The core mechanism is dopamine. Pane draws on Wolfram Schultz's 1999 research at Cambridge, which established that the brain's reward circuits fire not on outcomes but on the prediction of outcomes. That distinction matters here. Streaming tokens, auto-generated scaffolding, commit velocity dashboards — Pane's claim is that these features aren't incidental UX choices. They're delivering precisely the neural signal that the brain interprets as forward progress, regardless of what's actually shipping.

To frame the trap, Pane borrows Will Manidis's concept of the 'tool-shaped object' — originally applied to bloated AI infrastructure — and applies it specifically to developer tooling. A tool-shaped object reproduces the texture of real work: the friction, the rhythm, the sense of momentum. What it doesn't reproduce is the output. By this definition, the best AI IDEs aren't tools so much as simulations of tools. The question Pane is asking isn't whether they generate code — they do — but whether engineers have any reliable way to distinguish token velocity from deployment velocity without deliberately stepping back to look.

The essay's structural claim is a crossover point at roughly 80% build completion. Below that threshold, AI coding tools are genuinely useful: they compress boilerplate, accelerate prototyping, and reduce cognitive overhead in ways that map directly onto shipped output. Above it, the work that remains — integration edge cases, production hardening, performance tuning — doesn't yield to AI acceleration in the same way. The tools keep generating. The feeling of progress persists. The output doesn't follow.

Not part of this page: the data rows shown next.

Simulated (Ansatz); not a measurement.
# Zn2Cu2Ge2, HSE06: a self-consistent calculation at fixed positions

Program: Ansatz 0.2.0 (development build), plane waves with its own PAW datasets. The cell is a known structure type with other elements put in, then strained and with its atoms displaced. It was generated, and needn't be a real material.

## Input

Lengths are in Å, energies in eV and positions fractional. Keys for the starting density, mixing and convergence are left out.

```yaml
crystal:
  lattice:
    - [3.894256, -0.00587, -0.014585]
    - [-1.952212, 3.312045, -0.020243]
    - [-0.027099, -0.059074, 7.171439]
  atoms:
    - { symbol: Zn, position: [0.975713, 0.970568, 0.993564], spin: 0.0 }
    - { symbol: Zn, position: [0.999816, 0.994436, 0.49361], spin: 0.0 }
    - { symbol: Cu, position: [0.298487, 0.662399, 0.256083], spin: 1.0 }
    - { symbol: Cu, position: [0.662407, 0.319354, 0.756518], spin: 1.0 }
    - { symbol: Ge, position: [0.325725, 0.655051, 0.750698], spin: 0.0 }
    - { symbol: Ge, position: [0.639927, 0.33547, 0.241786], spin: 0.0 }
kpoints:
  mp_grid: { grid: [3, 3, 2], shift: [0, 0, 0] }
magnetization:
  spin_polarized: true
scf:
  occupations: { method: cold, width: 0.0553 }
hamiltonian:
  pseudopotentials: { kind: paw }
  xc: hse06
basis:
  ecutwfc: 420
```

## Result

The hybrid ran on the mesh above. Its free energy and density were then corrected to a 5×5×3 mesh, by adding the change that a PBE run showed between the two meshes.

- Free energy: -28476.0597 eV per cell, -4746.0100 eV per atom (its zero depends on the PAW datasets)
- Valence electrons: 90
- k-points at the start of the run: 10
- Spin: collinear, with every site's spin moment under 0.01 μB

Pane isn't arguing that these tools are bad, or that engineers are naive for using them. He's identifying something more specific: a failure mode that activates precisely because the tools work so well in the early stages. By the time the crossover happens, the neurochemical pattern is established. The environment gives no signal that anything has changed. The instinct to check — to look up from the terminal and ask whether the last three hours of generation actually moved the product forward — is exactly the instinct that gets eroded.

That's the argument, anyway. Whether it holds up against engineering teams using these tools at scale is a harder question, and one the essay doesn't attempt to answer.